- Joined
- May 15, 2005
- Messages
- 1,212
- Format
- 8x10 Format
Yes- for sure, quit using the FeOx#2. Also, humidify your paper before printing, especially when the air is dry. Get a bath of steaming water, or a tea kettle, and suspend the paper in the vapor stream (don't drop it in, or it will get totally wet and then you'll have to wait for the paper to dry out again). When the paper feels slightly limp to the touch, then coat, and print immediately upon the coating being dry to the touch.
Well, my #2 soln is running low anyway so it off to the B&S website - I'd like to try Ziatype so I need Lithium Pd (I have 25ml here) - I also have 25ml Sodium Pd and about 10ml Ammonium Pd - will these also work for POP Ziatype ? Along with the Amm ferric Oxalate I'll certainly oder the Ammonium Dichromate %5, maybe get some %20 for fun and cut it to %5 if its too harsh - I'll leave tungstate/gold for another day ...

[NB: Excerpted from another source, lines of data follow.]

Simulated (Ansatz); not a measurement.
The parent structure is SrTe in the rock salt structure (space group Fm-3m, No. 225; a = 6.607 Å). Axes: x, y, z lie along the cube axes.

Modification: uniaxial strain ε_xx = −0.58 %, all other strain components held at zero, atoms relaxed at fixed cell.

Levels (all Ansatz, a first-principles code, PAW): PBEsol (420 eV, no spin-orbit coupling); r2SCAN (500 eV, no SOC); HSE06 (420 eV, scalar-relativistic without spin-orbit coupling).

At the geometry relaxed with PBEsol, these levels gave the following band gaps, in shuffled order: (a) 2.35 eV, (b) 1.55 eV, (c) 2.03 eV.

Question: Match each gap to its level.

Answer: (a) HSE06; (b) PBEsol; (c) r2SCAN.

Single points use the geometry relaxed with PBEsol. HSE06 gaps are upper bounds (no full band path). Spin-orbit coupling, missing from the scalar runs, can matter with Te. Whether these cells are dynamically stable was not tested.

Now - NA2 - that is a DOP right ? If I understand its the same as I am doing but it uses a platinum salt as a contrast agent ? so I still need standard soln#1 ? and then mix it with Pd (any particular Pd?) and the NA2 for contrast... what sort of drop count ratios am I looking at to replicate a 'standardized' 8/14/24 drop count (#1,#2,Pd) in the classic formulation ?
hope my questions are making sense ! I just like to order in good proportion so I'm not left with a bunch of chems on standby as a top-up order of such and such chemical is in the mail (unnecessarily)
thanks for your help,
Nick
for a 5x7 print, on COT320, I use 7 drops Pd (or a blend of Pt and Pd), 7 drops FeOx #1 (the sensitizer), and then add 1 drop of Na2 20% diluted 1:3. I add the Na2 on top of my sensitizer and metal salt mix.
The only problem I see is buying the ferric oxalate in solution. 100 ml is quite a bit and it might go south on you before you've used it up. All depends how large and how often you print. Figure roughly 3 months as shelf life for ferric oxalate.
regarding the na2 drop ratio -- i see arentz' book recommends cutting the 20% stock solution to a range of more dilute bottles and then eeking out the drops in 2.5%, 5% and 10% amounts, as you climb up the contrast scale ..... however, i just read here that our experienced friend from d.c. is using the 20% stock diluted 1:3 (what's that, about 2.5%??) and adding one drop per contrast grade --at least, that's how i interpreted it-- and that sounds like an elegantly simple approach ..... i'm about to experiment with na2 myself in the next week or so (after more than a decade using the traditional a/b method), and wanted to ask if there's a threshhold for how many drops of na2 to add (for instance, if printing an underexposed neg and 1 or 2 or 3 drops aren't sufficient, can you simply go on to 4 or 5 drops added in on top of the sensitizer/pd solution?) ..... and another question -- how does the effect of na2 differ when printing with straight pd vs. a pd/pt combination? i hear pt is not necessary to get deep, cool blacks if you're using na2 -- what advantage is there to adding pt?
Some friends and I did some pt/pd printing this weekend and a strange thing happend. We tried double coating and guess what. We could not get black, only dark gray!? But around the edges where you could see the bottom layer its was black.